Yes, that might be a problem, but don’t think it is. So far, my investigations have shown, at least to my own satisfaction, that it’s remarkably easy and feels very natural to extend Prolog with features from Erlang, or, if you want, to combine the logic programming model of computation with the actor programming model.
Here’s an example from the manuscript which didn’t fit in the Erlang’19 paper. It shows how a tiny yet fairly generic encapsulated search predicate can be implemented on top of an actor in Web Prolog. It doesn’t have all the features a “real” pengine has, but it shows, quite nicely I think, how easy it is to build such a thing on top of an actor:
search(Query, Pid, Options) :-
self(Self),
spawn(query(Query, Self), Pid, [
monitor(true),
src_predicates([query/2])
| Options
]).
query(Query, Parent) :-
self(Self),
call_cleanup(Query, Det=true),
( var(Det)
-> Parent ! success(Self, Query, true),
receive({
next -> fail;
stop ->
Parent ! stopped(Self)
})
; Parent ! success(Self, Query, false)
).
We don’t have to assume that the implementation is available at the remote node. Instead, by passing the src_predicate
option, we send the predicate query/2
along for injection into the workspace of the process. Here is an example of how search/3
can be used to query a remote node:
?- search(p(X), Pid, [
node('http://remote.org')
]).
Pid = 1879876@'http://remote.org'.
?- flush.
Shell got success(1879876@'http://remote.org', p(a), true)
true.
?- $Pid ! next.
true.
?- flush.
Shell got success(1879876@'http://remote.org', p(b), true)
true.
?- $Pid ! stop.
true.
?- flush.
Shell got stopped(1879876@'http://remote.org')

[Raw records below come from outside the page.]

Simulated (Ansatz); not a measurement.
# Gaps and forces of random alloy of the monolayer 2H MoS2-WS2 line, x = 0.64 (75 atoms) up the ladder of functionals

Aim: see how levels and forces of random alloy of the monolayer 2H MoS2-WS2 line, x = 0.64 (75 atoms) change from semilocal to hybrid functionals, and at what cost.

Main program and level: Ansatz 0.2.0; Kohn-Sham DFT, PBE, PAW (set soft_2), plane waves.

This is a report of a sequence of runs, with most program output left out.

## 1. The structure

Shell got down(1879876@'http://remote.org', true)
true.
?-
Note that the code for search/3
does not say anything about what should happen if an exception is thrown, which would for example be the case if the predicate called by the goal is not defined. But since the spawned process is monitored, the error message will eventually reach the mailbox of the spawning process anyway, in the form of a down
message. The same is true for failure.
The key here is the receive/1-2
predicate and the decision to make it semidet, allowing it too fail if the body of one of its receive clauses fails. Here’s what I say about the much smaller examples in the paper:
The tiny examples in this section highlighted a vital feature of the Web Prolog design as they showed how Prolog-style search and Erlang-style concurrency can be integrated and how a non-deterministic query can be supplied with a deterministic interface. This is precisely the point where the logic programming model and the actor programming model – represented here by Prolog and Erlang – interface with each other. This suggests that Prolog’s backtracking mechanism is perfectly compatible with, and in fact complements, the proposed Erlang-like mechanisms for spawning actors and handling the communication between them.
Of course, since pengines are available, you don’t have write your own solver.
So, does Web Prolog deserve to be called a multi-paradigm programming language then? Yes, why not, because in the very nicely organised and very well argued taxonomy of programming paradigms by Peter van Roy, as seen below, it is indeed possible to pinpoint exactly where Web Prolog fits in. I have enclosed the relevant boxes in boxes with rounded corners. (The original diagram, with explanations, is available here, and a book chapter, with even more explanations here.)
With access to predicates for asserting and retracting facts in the dynamic database, traditional Prolog has always been able to support imperative programming (and later additions such as setarg/3
has of course amplified this). Thus Prolog has never really been a single-paradigm programming language, and this is reflected in van Roy’s taxonomy. With the addition of support for the actor programming model, Web Prolog becomes a much clearer as well as (in my view) a more interesting example of a multi-paradigm programming language.